Bally’s Cuts 15% of Its Interactive Division Workforce in North America
As part of business restructuring, Bally’s Corporation has decided to cut 15% of workers from the North American interactive division. According to the company, it would help to reduce operating costs and continue Bally’s commitment to achieving profitable operations in its North American interactive segment.
The operator said that the elimination of positions within the interactive business were subject to local law and consultation requirements in certain countries, as well as the operator’s business needs.
It is expected that the redundancies will take place during the first quarter, while the 15% cut of workforce may cost from $10m to $15m in cash severance payments.
In a letter to Bally’s Interactive employees Lee Fenton, Bally’s chief executive, called the decision a difficult one.
Fenton noted that they’d reflected hard as a business to come to that conclusion; everyone put in so much effort last year, and he was proud of what they achieved together; however, they didn’t manage to achieve everything they had hoped for.
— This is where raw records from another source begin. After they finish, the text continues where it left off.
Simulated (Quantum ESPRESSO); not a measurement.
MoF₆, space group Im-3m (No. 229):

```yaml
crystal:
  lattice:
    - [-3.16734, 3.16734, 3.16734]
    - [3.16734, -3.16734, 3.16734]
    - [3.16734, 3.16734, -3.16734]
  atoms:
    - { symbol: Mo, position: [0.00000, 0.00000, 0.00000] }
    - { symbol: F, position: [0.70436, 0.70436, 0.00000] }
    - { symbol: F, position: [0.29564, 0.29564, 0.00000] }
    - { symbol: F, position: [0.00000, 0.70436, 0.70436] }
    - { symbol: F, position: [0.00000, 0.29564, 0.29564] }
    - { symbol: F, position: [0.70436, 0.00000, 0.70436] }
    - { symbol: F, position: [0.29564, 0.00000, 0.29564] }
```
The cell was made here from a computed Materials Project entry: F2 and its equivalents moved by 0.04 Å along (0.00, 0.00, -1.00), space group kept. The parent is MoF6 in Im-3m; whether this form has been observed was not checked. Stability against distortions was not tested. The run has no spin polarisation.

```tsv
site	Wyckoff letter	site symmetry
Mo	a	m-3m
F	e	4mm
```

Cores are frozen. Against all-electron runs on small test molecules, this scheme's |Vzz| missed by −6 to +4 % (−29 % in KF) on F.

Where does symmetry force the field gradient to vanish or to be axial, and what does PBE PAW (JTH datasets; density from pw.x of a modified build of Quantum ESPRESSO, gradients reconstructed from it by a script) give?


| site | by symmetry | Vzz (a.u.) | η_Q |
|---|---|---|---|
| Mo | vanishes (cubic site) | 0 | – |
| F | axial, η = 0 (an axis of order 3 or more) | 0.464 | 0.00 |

Fenton also said that their mature businesses continued to grow but were facing into macro uncertainties; their North America business remained an investment market, where the returns would be reaped but they could then see that would take some time to come to fruition, so they needed to manage their cost base appropriately.
Those employees who are to face the impact of the workforce cut will be contacted in the coming days and will be fully supported by Bally’s with fair terms and treatment.
Fenton noted that they had very special people there, and the employees being affected weren’t just colleagues, they’re friends. The CEO also called the rescoping of the company’s roadmaps to the right size “an opportunity to reset the business”.